The long-running case, which was first launched in 2000 at the request of rival semiconductor firm Advanced Micro Devices (AMD), hinges on Intel’s use of rebates to computer makers and retailers to encourage the purchase of its microprocessors or PCs containing them. While it’s perfectly legal for companies to offer sales incentives, the law takes a more jaundiced view of rebates offered by companies with dominant market positions because the payments may serve to lock in a monopoly. Intel currently enjoys more than 80% global market share in PC processors. EU law also forbids companies from selling products at below cost to exclude competitors, which AMD claims Intel did in some cases.
In its original complaint to the EU’s Competition Directorate—then headed by Italian academic Mario Monti and now led by Dutch businesswoman Neelie Kroes—AMD alleged that Intel’s rebates (also known as the “Intel Inside” program) were anti-competitive because they encouraged PC makers to buy Intel chips instead of AMD’s. The case was expanded in 2008 to encompass PC retailers, after AMD claimed that Germany’s MediaMarkt and others had been paid by Intel not to stock PCs built on AMD processors.
Although the size of the potential penalty hasn’t yet been announced, Bloomberg News reported today that it could top €1 billion ($1.36 billion) based on a 2006 formula that fines companies up to 30% of their revenue from allegedly infringing practices, multiplied by the number of years the violation occurred. The EU has the right to fine companies as much as 10% of their annual revenues, and Intel’s sales last year were $37.6 billion.
It's unlikely the Commission would order a penalty as large as $3.8 billion; its largest-ever fine to date was the €497 million ($675 million at current exchange rates) it ordered Microsoft to pay in 2004 after finding the software company's business practices violated European antitrust laws. That fine eventually grew to $1.16 billion last year after the Commission accused Microsoft of non-compliance with its executive order.
The big question, of course, is what this could mean for Intel and other antitrust authorities going forward. Intel, which will undoubtedly appeal the expected ruling, argues strenuously that its rebate program is legal and helps consumers by lowering prices for computers. But one of the key differences in European and American antitrust law is that while both examine the competitive impact of company behavior on consumers, Europe also considers its impact—real or potential—on rivals. AMD claims that Intel's rebates hurt its sales in Europe, but Intel generally responds that AMD's rising and falling market share historically has owed more to internal issues such as design or manufacturing problems.
The differences between European and American antitrust rules and enforcement have been a source of trans-Atlantic friction in recent years, especially after Mario Monti scotched GE's attempted takeover of Honeywell and then dropped the hammer on Microsoft. Even as the Europeans were aggressively pursuing the software giant on charges of illegal product bundling and failure to disclose key technology standards, the sweeping antitrust case against Microsoft brought by the U.S. Department of Justice under President Clinton was settled with little in the way of punishment under the more laissez-faire Bush Administration.
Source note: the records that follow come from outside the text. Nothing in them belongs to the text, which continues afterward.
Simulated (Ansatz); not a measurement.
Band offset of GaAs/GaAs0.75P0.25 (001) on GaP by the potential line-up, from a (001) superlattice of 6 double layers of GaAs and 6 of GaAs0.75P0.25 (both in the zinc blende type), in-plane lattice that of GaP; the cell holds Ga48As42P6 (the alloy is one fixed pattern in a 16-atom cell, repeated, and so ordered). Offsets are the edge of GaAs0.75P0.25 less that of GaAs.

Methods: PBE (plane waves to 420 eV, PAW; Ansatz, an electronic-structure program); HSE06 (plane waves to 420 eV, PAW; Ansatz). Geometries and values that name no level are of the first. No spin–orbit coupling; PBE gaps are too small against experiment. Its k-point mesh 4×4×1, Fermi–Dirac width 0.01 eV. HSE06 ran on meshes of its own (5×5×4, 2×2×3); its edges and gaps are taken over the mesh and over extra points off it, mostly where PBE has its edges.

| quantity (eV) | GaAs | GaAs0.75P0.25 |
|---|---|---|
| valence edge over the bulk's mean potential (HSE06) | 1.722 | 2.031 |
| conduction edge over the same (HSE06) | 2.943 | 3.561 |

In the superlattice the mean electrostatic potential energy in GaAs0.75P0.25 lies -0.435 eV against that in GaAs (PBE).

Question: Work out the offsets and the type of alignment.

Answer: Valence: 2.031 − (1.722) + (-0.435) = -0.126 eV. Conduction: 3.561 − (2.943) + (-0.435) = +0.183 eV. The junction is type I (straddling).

Now, under President Obama and his new antitrust chief, Christine Varney, U.S. antitrust enforcement could ratchet up again. The Federal Trade Commission (FTC) launched a formal investigation of Intel's business practices in 2008, and Europe's expected ruling against Intel could add fuel to the fire. Intel also faces probes by the New York State Attorney General and a U.S. civil suit filed by AMD in 2005 that raises similar concerns about rebates and marketing practices. Intel has lost antitrust cases brought against it in South Korea and Japan, though the impact on the company has been limited.
It's impossible to know without seeing the EU's ruling—which reportedly runs hundreds of pages—the basis on which the Commission makes its case. But several past rulings in Europe have found dominant companies in violation of antitrust rules when they used rebates to exclude competitors. In a 2001 case against Michelin, the EU found that the tiremaker had improperly used sales incentives to encourage dealers to sell more Michelin products. The ruling was upheld in 2003 by the European Court of First instance. In a 1999 case against British Airways, affirmed in 2003, the Commission found that its sales incentives to travel agents were anti-competitive.
Legal experts say both of the precedents are flawed, especially because the incentive programs didn't lift the fortunes of the companies that used them. What's more, consumers were more helped than hurt by both programs—at least, from the standpoint of prices—although arguably the programs restricted choice in the marketplace.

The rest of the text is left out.